The Crazy And Charming Theory Of Love In Plato’s “Symposium”

Published April 2, 2015
Updated February 19, 2020

Taking place thousands of years ago, Aristophanes' theory on love is more sophisticated and progressive than a lot of modern politicians.

Symposium Scene

A symposium scene on a 5th century BCE Greek cup currently housed in the State Antiquities Collection in Munich, Germany. Source: Wikimedia

Written 2,400 years ago, Plato’s philosophical novella, Symposium, includes one of the weirdest – and most charming – explanations of why people fall in love ever invented. Plato gives this trippy exegesis to the playwright Aristophanes, who appears as a character in the book.

Before turning to Aristophanes’s odd speech, let’s set the stage. First, we’re at a dinner party. Wealthy Athenian men have gathered, as they often did, to drink wine, eat, philosophize, and carouse with women, younger men, or each other. On this (fictional) occasion, the guests are all playwrights and philosophers and they include Plato’s idol Socrates. As the night progresses, the conversation turns to the meaning of love.

In the Greek world, two-and-a-half millennia ago, writers and thinkers often viewed love with suspicion because it aroused passions that could drive a man to abandon responsibility, obsess, and/or go mad. But the guests at this symposium seek to find what is praiseworthy about love. One man says it makes lovers brave, particularly homosexual soldiers who serve alongside each other in the army; their love would make them more valiant than the loveless. Later Socrates suggests that learning to love is a step toward discovering higher beauty and truth, such as offered by philosophy.

Plato's Symposium

Detail from the 1869 painting ‘Plato’s Symposium’ by Anselm Feuerbach on display at the Staatliche Kunsthalle Karlsruhe, one of Germany’s more prestigious art museums. Source: Cultural Institute

The most memorable speech of the night – and the strangest – comes from Aristophanes. After recovering from a bout of hiccups, the playwright starts his speech. Instead of an intellectual discourse, he tells a story, a myth of the origins of love.

Aristophanes says that at the beginning of the world human beings looked very different:

“Primeval man was round, his back and sides forming a circle; and he had four hands and four feet, one head with two faces, looking opposite ways, set on a round neck and precisely alike… He could walk upright as men now do, backwards or forwards as he pleased, and he could also roll over and over at a great pace, turning on his four hands and four feet, eight in all, like tumblers going over and over with their legs in the air; this was when he wanted to run fast.”

These weird, fused humans had three sexes, not the two we have today. Some were male in both halves, some were female in both haves, and others had one male half and another female half. According to this tale, they were more powerful than today’s frail human creatures. Aristophanes says, “Terrible was their might and strength, and the thoughts of their hearts were great, and they made an attack upon the gods.”

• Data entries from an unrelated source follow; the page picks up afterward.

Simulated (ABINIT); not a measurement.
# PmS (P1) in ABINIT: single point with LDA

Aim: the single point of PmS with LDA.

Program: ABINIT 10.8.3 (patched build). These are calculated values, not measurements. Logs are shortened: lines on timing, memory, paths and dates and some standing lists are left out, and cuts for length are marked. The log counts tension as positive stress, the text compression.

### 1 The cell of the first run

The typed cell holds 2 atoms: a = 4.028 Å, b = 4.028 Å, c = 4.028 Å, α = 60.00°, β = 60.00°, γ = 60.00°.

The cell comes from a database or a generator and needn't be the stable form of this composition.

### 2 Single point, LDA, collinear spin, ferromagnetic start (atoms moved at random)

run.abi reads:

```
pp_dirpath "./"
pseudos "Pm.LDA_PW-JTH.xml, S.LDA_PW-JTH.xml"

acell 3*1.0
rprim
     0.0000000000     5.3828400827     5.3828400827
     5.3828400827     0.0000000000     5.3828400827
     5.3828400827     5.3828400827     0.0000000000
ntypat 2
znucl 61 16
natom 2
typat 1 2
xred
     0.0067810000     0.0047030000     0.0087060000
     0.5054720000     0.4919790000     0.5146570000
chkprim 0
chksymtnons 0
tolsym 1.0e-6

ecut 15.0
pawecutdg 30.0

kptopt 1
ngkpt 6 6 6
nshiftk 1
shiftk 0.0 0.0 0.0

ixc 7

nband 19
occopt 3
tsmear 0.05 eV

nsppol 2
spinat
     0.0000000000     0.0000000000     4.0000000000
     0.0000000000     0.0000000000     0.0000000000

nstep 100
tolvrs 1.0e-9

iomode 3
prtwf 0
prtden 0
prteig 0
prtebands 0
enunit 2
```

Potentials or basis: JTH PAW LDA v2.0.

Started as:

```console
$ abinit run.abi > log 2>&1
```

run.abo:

The gods met to discuss how they would deal with these circular attackers. Several suggested all-out slaughter. But Zeus said that humanity simply needed to be humbled, not destroyed. The gods decided to sever the humans in two. “And if they continue to be insolent and will not be quiet,” said Zeus, “I will split them again and they shall hop about on a single leg.”

The gods halved the humans. And so now, in this new age of split selves, the two halves roam the face of the earth searching for one another. Male searching for male, female searching for female, and male and female searching for each other – it is all part of the same story, according to the playwright. And finding that other, original part of yourself… That is love. As Aristophanes concludes,

“After the division the two parts of man, each desiring his other half, came together, and throwing their arms about one another, entwined in mutual embraces, longing to grow into one.”

John has been writing for All That Is Interesting since 2014 and now lives in Madrid, Spain, where he writes and consults on international development projects in East Africa.
John Kuroski
John Kuroski is the editorial director of All That's Interesting. He graduated from New York University with a degree in history, earning a place in the Phi Alpha Theta honor society for history students. An editor at All That's Interesting since 2015, his areas of interest include modern history and true crime.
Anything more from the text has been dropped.